Create and attach the firewall.

Note
Note

By default, an internal "drop all" rule is enabled in IP tables if none of the defined rules match the real-time data packets.

  1. Create new firewall rules using firewall-rule-create command and providing the protocol, action (allow, deny, reject) and name for the new rule.

    Firewall actions provide rules in which data traffic can be handled. An allow rule will allow traffic to pass through the firewall, deny will stop and prevent data traffic from passing through the firewall and reject will reject the data traffic and return a destination-unreachable response. Using reject will speed up failure detection time dramatically for legitimate users, since they will not be required to wait for retransmission timeouts or submit retries. Some customers should stick with deny where prevention of port scanners and similar methods may be attempted by hostile attackers. Using deny will drop all of the packets, making it more difficult for malicious intent. The firewall action, deny is the default behavior.

    The example below demonstrates how to allow icmp and ssh while denying access to http. See the neutron command-line reference at http://docs.openstack.org/cli-reference/content/neutronclient_commands.html on additional options such as source IP, destination IP, source port and destination port.

    Note
    Note

    You can create a firewall rule with an identical name and each instance will have a unique id associated with the created rule, however for clarity purposes this is not recommended.

    neutron firewall-rule-create --protocol icmp --action allow --name allow-icmp
    neutron firewall-rule-create --protocol tcp --destination-port 80 --action deny --name deny-http
    neutron firewall-rule-create --protocol tcp --destination-port 22 --action allow --name allow-ssh
  2. Once the rules are created, create the firewall policy by using the firewall-policy-create command with the --firewall-rules option and rules to include in quotes, followed by the name of the new policy. The order of the rules is important.

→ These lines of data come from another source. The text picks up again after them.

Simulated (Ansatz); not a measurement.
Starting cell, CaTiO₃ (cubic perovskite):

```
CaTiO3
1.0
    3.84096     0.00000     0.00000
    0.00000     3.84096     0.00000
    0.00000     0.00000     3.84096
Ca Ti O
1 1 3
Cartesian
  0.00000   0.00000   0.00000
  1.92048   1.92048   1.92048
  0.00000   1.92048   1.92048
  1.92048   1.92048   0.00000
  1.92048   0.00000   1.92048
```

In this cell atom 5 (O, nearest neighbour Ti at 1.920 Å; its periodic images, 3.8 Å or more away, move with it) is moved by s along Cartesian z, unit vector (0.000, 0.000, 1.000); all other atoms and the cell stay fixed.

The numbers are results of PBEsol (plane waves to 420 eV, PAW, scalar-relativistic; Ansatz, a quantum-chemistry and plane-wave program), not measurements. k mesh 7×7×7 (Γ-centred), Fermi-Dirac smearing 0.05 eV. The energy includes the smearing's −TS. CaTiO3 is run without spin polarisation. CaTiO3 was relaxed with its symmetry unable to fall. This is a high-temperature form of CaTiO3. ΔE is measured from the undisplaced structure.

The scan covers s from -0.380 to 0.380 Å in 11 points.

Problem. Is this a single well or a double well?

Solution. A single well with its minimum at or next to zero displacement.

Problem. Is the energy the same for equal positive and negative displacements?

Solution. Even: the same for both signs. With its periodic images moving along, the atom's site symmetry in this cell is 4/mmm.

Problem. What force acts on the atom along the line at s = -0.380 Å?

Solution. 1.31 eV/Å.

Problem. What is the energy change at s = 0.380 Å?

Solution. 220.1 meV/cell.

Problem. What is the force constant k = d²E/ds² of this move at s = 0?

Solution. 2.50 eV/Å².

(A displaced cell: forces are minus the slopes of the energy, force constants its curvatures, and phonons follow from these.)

    neutron firewall-policy-create --firewall-rules "allow-icmp deny-http allow-ssh" policy-fw
  3. Finish the firewall creation by using the firewall-create command, the policy name and the new name you want to give to your new firewall.

    neutron firewall-create policy-fw --name user-fw
  4. You can view the details of your new firewall by using the firewall-show command and the name of your firewall. This will verify that the status of the firewall is ACTIVE.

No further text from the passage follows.